Yet this isn't just a manual on a part of pop culture. It runs the gamut as both a historical and political lesson, and demonstrates quite concisely how elements of both sometimes inadvertently conspired to bring the Yugo to the USA and to destroy it for good in the end. You get a history of the Yugo, as well as a brief history of Yugoslavia, of political backroom dealings, and of the man behind selling the Yugo, Malcolm Bricklin.

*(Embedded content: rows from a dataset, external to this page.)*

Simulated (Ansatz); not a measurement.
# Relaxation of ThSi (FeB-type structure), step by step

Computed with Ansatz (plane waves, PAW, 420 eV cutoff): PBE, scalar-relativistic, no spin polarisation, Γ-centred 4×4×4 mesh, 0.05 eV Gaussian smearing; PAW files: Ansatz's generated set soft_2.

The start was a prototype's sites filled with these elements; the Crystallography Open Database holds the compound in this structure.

The Bricklin story alone is worth the price of the book. Bricklin had (and continues to have) an entrepreneurial history littered with one failure after another, but apparently could sell oceanfront property in Nebraska. In that respect, the Yugo was doomed from the start. For if there is one thing Bricklin is attracted to, it's a bad idea. Yet the timeline of the Yugo's failure is amusing to behold. You see it coming from a mile away, but only because-- thanks to this book-- you now know what was going on behind the scenes. From cars literally falling apart to Zastava's (the manufacturer of the Yugo) factory of drunks to Bricklin himself, the Yugo experiment was as doomed as a Slobodan Milosevic political rival.

At times overstated but never boring, Vuic makes the history of the Yugo a must-read for all you Cliff Clavins out there who want to know a little about a lot, or in this case a lot about the little Yugo. There is a ton of fodder for water cooler discussion in here, and a little more to boot.